Cravaack and Nolan fight for District 8

Republican U.S. Representative Chip Cravaack is trying to keep his seat in a historically left-leaning district.

Cravaack and Nolan fight for District 8

Brian Arola

Horticulture senior and Iron Range native Natalie Walker said her home district is distinctly Democrat-leaning.

History would agree with her. Before 2010, the area that is now the 8th Congressional District was held by Democrats for more than 60 years.

So it’s a change to see Republican Chip Cravaack representing the 8th District.

Now, Democratic challenger and former Congressman Rick Nolan is looking to take back the historically left-leaning district in a race that’s one of the most-watched in Minnesota.

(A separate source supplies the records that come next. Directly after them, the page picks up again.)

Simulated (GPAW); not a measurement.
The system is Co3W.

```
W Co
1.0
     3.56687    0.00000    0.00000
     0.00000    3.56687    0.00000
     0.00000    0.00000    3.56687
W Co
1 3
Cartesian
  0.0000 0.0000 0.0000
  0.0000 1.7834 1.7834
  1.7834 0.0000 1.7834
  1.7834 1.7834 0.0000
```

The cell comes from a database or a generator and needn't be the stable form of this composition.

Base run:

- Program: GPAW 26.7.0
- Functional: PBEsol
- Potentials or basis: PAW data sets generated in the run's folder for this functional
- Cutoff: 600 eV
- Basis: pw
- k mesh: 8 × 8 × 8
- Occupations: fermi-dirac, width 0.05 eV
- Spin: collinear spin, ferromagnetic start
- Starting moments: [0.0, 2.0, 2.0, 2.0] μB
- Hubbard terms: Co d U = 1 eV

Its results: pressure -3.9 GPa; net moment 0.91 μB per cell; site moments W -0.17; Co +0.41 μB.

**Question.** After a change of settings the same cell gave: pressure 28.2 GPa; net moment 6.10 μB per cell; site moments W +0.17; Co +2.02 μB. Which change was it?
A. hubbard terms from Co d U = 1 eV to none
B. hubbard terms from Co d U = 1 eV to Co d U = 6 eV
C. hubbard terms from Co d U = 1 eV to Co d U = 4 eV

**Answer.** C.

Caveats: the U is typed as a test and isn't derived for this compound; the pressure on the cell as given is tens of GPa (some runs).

The 8th District stretches from near North Branch to the Canadian border. It covers areas where timber, mining and tourism are major industries.

The race between Cravaack and Nolan is among the nation’s most competitive, said Tony Hill, assistant professor of political science at the University of Minnesota-Duluth.

“It’s really hard to remember a race in Minnesota that’s been contested as hotly as this 8th District race,” Hill said.

A flood of negative advertising and outside money coming in have also made it a particularly contentious election.

“You can’t turn on the TV in Duluth, even during entertainment programs, without seeing these constant ads,” Hill said. “We’re not used to seeing as many negative ads that are being run here.”

David Schultz, law professor at Hamline University, said the race has devolved into personal attacks lately.

“It’s a very nasty race that seems to be degenerating in the last week or so into less about what the policies are and more just simply all about personal accusations,” Schultz said.

Cravaack’s 2010 upset of long-term Democratic Rep. Jim Oberstar could mean a tide change in the district, Schultz said.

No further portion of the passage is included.